Introducing New Deep Learning NLP Assistants for DSDL

The Splunk App for Data Science and Deep Learning (DSDL) now has two new assistant features for Natural Language Processing. DSDL has been offering basic natural language processing (NLP) capabilities using the spaCy library. The new features now add ever-new capabilities to the Splunk platform using Transformers libraries that utilize deep neural network technologies to provide intelligent and accurate results in text classifications and summarizations.

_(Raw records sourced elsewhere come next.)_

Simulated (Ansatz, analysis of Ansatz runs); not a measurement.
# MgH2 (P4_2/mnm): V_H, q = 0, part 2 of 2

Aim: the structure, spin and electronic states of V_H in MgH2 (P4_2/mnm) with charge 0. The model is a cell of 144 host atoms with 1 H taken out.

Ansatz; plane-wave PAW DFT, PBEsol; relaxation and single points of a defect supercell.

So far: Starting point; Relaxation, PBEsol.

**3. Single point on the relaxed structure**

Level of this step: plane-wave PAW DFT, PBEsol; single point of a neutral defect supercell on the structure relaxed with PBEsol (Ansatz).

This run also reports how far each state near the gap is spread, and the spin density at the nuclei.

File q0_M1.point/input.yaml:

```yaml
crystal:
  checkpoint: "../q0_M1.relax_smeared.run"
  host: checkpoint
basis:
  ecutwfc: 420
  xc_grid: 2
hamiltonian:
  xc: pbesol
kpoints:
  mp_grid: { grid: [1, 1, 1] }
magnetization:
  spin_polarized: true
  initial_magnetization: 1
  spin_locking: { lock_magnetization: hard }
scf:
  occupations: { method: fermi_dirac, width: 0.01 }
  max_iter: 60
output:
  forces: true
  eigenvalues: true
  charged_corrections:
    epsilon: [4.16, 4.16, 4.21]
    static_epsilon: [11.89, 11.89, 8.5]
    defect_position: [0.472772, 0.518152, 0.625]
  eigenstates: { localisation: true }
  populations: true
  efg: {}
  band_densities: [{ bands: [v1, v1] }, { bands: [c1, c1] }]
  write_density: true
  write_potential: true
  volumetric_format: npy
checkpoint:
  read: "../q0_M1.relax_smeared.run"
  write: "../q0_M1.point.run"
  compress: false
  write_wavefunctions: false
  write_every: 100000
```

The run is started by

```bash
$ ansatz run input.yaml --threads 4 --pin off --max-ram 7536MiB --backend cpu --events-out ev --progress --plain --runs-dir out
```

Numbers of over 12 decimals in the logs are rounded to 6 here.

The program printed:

The new DSDL assistants provide an interface for any user to develop deep learning-based models without writing any Python code and help to standardize the SPL. You can leverage cutting-edge NLP tasks for your use cases using the new DSDL assistants.

Text Classification

Classical machine learning (ML) techniques use, for example, TFIDF, PCA, and Random Forest Classification to classify the text. The new Assistant for Deep Learning (DL) Text Classification uses Transformers BERT models to achieve text classifications that had never been done before. It will provide five advantages over traditional ML text classification that can help your business. I'll introduce each by comparing the outcomes from traditional ML, and DL approaches to classify text data comprising about 150 English words into its category. The training was done using 7,352 texts with ten epochs, and the other collection of 100 texts was applied to the test.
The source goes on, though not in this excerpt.